Navigating the Security Landscape of MetaMask Snaps

MetaMask Snaps is an open-source system that enables users to safely extend MetaMask's functionality, offering new wallet experiences. At its core, Snap is a JavaScript program operating inside MetaMask in an isolated environment.

In this blog we’ll explore the MetaMask Snaps security landscape. As blockchain security auditors from Consensys Diligence, we specialize in smart contract security. Consensys Diligence is a blockchain security firm with a comprehensive smart contract audit service to help projects across web3 build safe dapps.

Understanding the MetaMask Snap trust model

Every Snaps developer needs to understand the trust model inherent to MetaMask Snaps. This trust model delineates the trust boundaries between the different actors. The key message to remember is that end-users trust MetaMask but do not trust the dapps.

We formalized and summarized the trust model in the diagram below. This diagram depicts the different trust boundaries that developers must keep in mind when developing Snaps:

Three main trust boundaries for web3 dapps, users, and MetaMask

First, there is a trust boundary between the user and the dapp. Users never trust dapps. Indeed, dapps can be malicious, or compromised. They can make users believe that they are signing a given payload when in fact, they are signing something else.

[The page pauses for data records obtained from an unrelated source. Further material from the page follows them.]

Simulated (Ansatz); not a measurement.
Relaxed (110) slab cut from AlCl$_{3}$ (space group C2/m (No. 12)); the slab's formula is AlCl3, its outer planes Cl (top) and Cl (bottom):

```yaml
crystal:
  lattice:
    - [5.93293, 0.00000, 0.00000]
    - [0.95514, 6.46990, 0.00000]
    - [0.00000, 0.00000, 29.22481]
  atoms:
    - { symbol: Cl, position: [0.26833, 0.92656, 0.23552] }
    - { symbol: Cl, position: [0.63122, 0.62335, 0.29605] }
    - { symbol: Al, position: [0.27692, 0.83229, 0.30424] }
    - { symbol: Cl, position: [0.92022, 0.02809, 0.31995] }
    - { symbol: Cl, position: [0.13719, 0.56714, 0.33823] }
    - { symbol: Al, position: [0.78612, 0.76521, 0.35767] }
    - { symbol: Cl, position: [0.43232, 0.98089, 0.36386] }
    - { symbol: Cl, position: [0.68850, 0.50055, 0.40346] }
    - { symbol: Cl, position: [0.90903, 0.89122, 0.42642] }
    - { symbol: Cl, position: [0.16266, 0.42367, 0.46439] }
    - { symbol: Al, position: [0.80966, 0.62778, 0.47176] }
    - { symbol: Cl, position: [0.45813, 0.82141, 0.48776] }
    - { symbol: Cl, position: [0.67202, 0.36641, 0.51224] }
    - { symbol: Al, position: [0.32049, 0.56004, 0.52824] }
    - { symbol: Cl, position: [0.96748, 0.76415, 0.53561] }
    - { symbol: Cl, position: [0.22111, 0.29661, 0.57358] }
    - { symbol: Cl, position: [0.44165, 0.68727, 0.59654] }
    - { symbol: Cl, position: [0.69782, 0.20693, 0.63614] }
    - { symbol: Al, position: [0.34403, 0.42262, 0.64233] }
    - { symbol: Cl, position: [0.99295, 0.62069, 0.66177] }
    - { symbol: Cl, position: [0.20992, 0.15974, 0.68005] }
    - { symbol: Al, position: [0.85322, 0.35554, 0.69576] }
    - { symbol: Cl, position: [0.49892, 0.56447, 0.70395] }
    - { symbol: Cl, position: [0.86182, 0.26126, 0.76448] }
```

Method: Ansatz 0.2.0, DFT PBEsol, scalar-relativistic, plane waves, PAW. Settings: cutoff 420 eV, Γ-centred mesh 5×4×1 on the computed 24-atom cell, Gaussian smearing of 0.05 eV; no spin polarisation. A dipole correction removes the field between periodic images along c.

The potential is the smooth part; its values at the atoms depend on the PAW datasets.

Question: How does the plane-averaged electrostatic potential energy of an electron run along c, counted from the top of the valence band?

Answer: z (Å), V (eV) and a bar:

Second, there is a trust boundary around MetaMask and its extensions. Indeed, while users do not trust dapps, they trust MetaMask. MetaMask is the source of truth for the user. The payload displayed and signed inside MetaMask, whether it is through its core module, or Snaps, is what matters.

Third, there is also a trust boundary between the MetaMask core module and the Snap. Indeed, Snaps developers can interact with the core module of MetaMask through the Snaps API. This API implements a permission system meaning developers have to request permissions before accessing restricted API features. Yet, with appropriate permissions, Snaps can carry out critical actions such as accessing MetaMask root entropy, signing data, or communicating with external APIs.

In essence, the guiding principle for end-users in the MetaMask ecosystem is straightforward yet profound: End users should only have to trust in the information and interactions that occur within the MetaMask and MetaMask Snap context, known as the Trust Module.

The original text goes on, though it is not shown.